President of Bread for the World (and ELCA pastor) David Beckmann’s words at the Houston Food Bank tonight:
I’m hopeful. Since 1990 the world has cut in half the number of people living in poverty. In Bangladesh the kids are better nourished. You can see the kids. You can see it in the markets. They’re still poor, but they have made rapid progress.
If such progress is being made elsewhere, certainly we here in the US can do it. Hunger in America is a problem we can fix.
I want to propose a conservative goal for Houston. In 2017 hunger should be 1/3 less than it is now. We can do this. Houston will be even more prosperous than it is now.
You can’t change the world without advocacy. All the charitable food giving in the country amounts to 5% of the food the hungry receive. 95% comes from government programs like the summer feeding program, WIC and so forth. The big thing that helps people get out of hunger and poverty is jobs.
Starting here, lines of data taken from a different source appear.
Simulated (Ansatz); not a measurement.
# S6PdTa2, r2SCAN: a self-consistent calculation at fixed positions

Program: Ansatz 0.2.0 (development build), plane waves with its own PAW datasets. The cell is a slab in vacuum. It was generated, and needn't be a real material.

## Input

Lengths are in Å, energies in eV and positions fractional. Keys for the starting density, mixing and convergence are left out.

I’m impressed that you’re enrolling people in SNAP. I’m impressed by what you are doing here in Houston. These programs were strengthened and funded during the George W. Bush administration. If congress cuts the national nutrition programs by just 5% you’re going to be scrambling. Most of the people who represent Houston in the Texas legislature have voted for deep cuts in hunger programs. Advocacy matters.
Bread for the World organizes for people who pray “Give us this day our daily bread,” and now we are working more and more closely now with the Jewish and Muslim communities. We ask those who pray for the poor to speak to their legislators who create legislation for the poor to speak on behalf of the poor. We didn’t plan on this, but we’re spending the year defending the budget on behalf of the poor.
Congress made huge decisions about the fiscal cliff. They made no cuts to programs for the hungry. We have a month and a half until the next fiscal cliff. Maintain the circle of protection around the hungry and the poor.
Let’s get it done and get it done without brinksmanship. We are gambling with our economy. And those on the edges of our labor economy get hurt most of all.